Connecticut Enacts Legislation To Support The Phasing Out Of Existing Regulatory Process For Transfer Of Polluted Real Properties Or Business Operations In The State

Greenbaum, Rowe, Smith & Davis LLP

On October 2, 2020, Connecticut Governor Ned Lamont signed into law House Bill No. 7001 (Public Act No. 20-9), concerning that state’s transaction-triggered environmental law commonly known as the Transfer Act, Connecticut’s counterpart to New Jersey’s Industrial Site Recovery Act (ISRA). The new legislation modifies the universe of applicable transactions and events, but more importantly authorizes the development and implementation of regulations to transition from a transaction-triggered to release-based program.

Similar to ISRA, the Transfer Act requires certain filings with the Connecticut Department of Energy and Environmental Protection (CT DEEP) upon the transfer of an “establishment” as defined in the Act, which results in a “change in ownership,” also as defined in the Act.

Public Act No. 20-9 follows amendments to the Transfer Act which took effect in 2019. The 2019 amendments included modification of certain Transfer Act triggers, and to the state’s audit process for final “verification letters” requiring that a decision by the CT DEEP to audit a final verification issued to close a case by the Licensed Environmental Professional (LEP) be made within one year of the issuance of the verification.

Public Act No. 20-9 consists of two distinct parts:

  • The first part, Sections 1-14, took effect immediately and implements further modifications to certain definitions of the Transfer Act (for example, the threshold for the transfer of stock to be a trigger was increased from 40% to 50%).
  • The second part, Sections 15-23, requires the replacement of the Transfer Act with a release-based program under which the “trigger” will be the detection of a release of hazardous substances, rather than the “transfer of an establishment” that results in a “change of ownership.” The transition to a release-based program will not go into effect until the CT DEEP promulgates and adopts implementing regulations, a process that is anticipated to take at least a year or two. Public Act No. 20-9 calls for the convening of a working group to assist with the development of these implementing regulations.

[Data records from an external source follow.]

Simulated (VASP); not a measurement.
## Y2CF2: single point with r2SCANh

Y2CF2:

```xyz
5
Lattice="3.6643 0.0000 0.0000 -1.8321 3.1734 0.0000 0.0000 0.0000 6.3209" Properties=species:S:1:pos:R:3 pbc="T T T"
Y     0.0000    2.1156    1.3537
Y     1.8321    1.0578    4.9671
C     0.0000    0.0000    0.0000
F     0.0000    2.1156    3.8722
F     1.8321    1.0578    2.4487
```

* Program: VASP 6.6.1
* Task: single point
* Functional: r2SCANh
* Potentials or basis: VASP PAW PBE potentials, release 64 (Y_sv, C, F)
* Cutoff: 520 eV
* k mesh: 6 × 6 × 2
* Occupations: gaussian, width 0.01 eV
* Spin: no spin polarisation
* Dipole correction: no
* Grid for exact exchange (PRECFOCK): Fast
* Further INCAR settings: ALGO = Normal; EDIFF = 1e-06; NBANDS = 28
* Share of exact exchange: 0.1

Pending the adoption of implementing regulations by the CT DEEP, the Transfer Act remains in effect as modified by the legislation. Further, for parties and sites already in the system based on transaction-triggered events, it is anticipated that notwithstanding future transition of the program, active matters will still have to remain in the system and be taken to conclusion under the law and its regulations.

DISCLAIMER: Because of the generality of this update, the information provided herein may not be applicable in all situations and should not be acted upon without specific legal advice based on particular situations.